With the power of the Internet as a tool for dissemination, and with the seemingly inexhaustible capacity of Americans to jump on one media-driven cause after another (war on drugs to war on terror, easy jump), I don't think it's too far-fetched to worry about what might be in store for the rest of this century. I say worry because I feel that our civil rights will be threatened if enough people here become convinced that we are involved in a
Holy War. A great many of God's people aren't as concerned about preserving the concept of rights as we godless folk are, because they are sincerely convinced that Jesus will come trampling through the clouds any day now to whisk all the good lambs off to Heaven and sweep the nasty little goats into a great big hole in the ground, kicking and screaming, gnashing their teeth (not the Christian Reconstructionists, however, who believe that Christ's return will be far in the future. They had to postpone Judgment Day, since they are smart enough to know that it would take quite a good deal of time for them to establish the loony theocracy they envision).

At any rate, this all ties in to my feelings of increasing alienation, and to the story of Frankenstein, and to the old Hebrew scriptures, in some way or another. I realize my take on the novel is in some aspects similar to others and in other aspects very dissimilar. The third theme I mentioned earlier will have to be delved into in another blog, since it seems like the one which receives the most attention, probably because it's the most obvious: that of man playing God and suffering the consequences, or the dangers of reckless scientific, or technological, experimentation.

2.05.2005

Emperor, partially dressed

Quite a while back, maybe two years ago, I made some negative comments about John Ashbery at the Poetry Free-For-All. I called him "a sham", regardless of what Harold Bloom might say about him to the contrary. A few months after that I wrote a sort of apologetic post about Ashbery, which was both quite literally an apology for those comments as well as an attempt at a literary (insert laughter here) apologetic for his work, though in no sense did I lose the strong reservations I had, and still have, in regard to his esthetic approach to the craft of poem-making. I still think Ashbery's main body of work is, in an obvious sense, to literature what water is to scotch tape. If communication is the main purpose of any type of literature, and I suppose it ought to be, then Ashbery's poems don't function well in a literary sense, and, in some cases, do not function at all.

But there is an undeniable art to his poems, which are frequently lyrical and often beautiful, at least in a concrete sense, in that the words themselves have a pleasing sound and feel to them. Without that I suppose he wouldn't have achieved much. I remember reading that Auden, who picked Ashbery's first book for a literary prize of some distinction*, later claimed to have comprehended virtually nothing in the poems. Not surprising, because at first glance, and even after a few run-throughs, the poems seem highly competent, and they certainly appear to be fine works. It's only after repeated readings that one begins to get that creeping feeling of having been suckered.

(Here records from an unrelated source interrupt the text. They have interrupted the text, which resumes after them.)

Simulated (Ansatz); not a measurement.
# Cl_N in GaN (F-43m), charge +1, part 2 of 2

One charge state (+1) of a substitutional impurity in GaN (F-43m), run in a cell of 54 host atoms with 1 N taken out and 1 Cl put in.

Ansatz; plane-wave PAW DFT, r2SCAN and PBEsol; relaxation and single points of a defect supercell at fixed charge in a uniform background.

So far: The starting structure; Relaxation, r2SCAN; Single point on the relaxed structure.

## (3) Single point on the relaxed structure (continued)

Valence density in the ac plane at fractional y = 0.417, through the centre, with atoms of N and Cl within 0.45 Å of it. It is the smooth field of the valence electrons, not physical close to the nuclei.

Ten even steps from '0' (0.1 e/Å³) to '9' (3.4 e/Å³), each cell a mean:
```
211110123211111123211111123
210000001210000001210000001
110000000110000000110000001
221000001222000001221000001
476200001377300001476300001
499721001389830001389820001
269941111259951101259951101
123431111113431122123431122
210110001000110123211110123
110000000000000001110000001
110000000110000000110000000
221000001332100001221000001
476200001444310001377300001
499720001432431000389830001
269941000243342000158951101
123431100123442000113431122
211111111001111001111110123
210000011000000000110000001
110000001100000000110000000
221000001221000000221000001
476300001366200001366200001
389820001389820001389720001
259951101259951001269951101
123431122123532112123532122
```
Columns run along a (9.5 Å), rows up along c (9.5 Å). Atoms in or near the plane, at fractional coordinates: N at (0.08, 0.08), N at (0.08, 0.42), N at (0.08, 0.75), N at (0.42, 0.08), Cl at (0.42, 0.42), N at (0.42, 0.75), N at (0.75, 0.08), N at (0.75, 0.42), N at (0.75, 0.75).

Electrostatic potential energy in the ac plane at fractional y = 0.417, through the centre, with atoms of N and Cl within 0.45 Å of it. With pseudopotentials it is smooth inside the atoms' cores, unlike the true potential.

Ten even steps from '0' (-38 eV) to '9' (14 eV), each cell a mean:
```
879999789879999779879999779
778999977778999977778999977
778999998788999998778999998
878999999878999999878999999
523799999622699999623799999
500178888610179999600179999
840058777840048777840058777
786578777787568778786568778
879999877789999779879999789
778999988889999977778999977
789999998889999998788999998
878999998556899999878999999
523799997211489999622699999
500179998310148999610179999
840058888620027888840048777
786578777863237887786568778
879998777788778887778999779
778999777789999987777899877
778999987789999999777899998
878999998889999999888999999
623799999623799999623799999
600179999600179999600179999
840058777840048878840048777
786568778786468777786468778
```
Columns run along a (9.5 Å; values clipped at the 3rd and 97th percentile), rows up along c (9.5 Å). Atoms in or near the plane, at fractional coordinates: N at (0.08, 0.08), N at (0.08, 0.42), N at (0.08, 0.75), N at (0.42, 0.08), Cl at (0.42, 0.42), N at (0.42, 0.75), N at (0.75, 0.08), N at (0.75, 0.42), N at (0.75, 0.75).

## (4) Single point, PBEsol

After that initial feeling, some readers either give up or keep reading him anyway, out of some sort of nagging jealousy maybe, wondering what in the hell everyone else is discovering in those ornate fakes. Why the hell is this man famous? Why the hell is this man championed by one of the most powerful critics in academia? What the fuck?

I can't speak for others, but for me there was a third phase. I had reached a point at which I was convinced that Ashbery was a sham, that his poems were nonsense served up as an elite type of modern poetry, not blatant nonsense, like some of the work of a fellow "New York School" poet Kenneth Koch, but a tricky and deceptive nonsense. I believed that he represented everything that was rotten esthetically (and more broadly philosophically) in modern art and literature. He was the enemy of Reason. He was the Great Satan, the Naked Emperor who purposefully destroyed lines of communication, purposefully frustrated the passing down of ideas and ideals, and who was wrongly glorified because of it. He was the Laureate of Doubt and Uncertainty. The perfect and fitting literary icon for a thoroughly fucked-up age.

Then I made some public comments about Ashbery (though this was that very minor-leaguey, arm-chair-quarterbacky, back-seat-drivery, Internety public we're talking about. Yes, this one here.)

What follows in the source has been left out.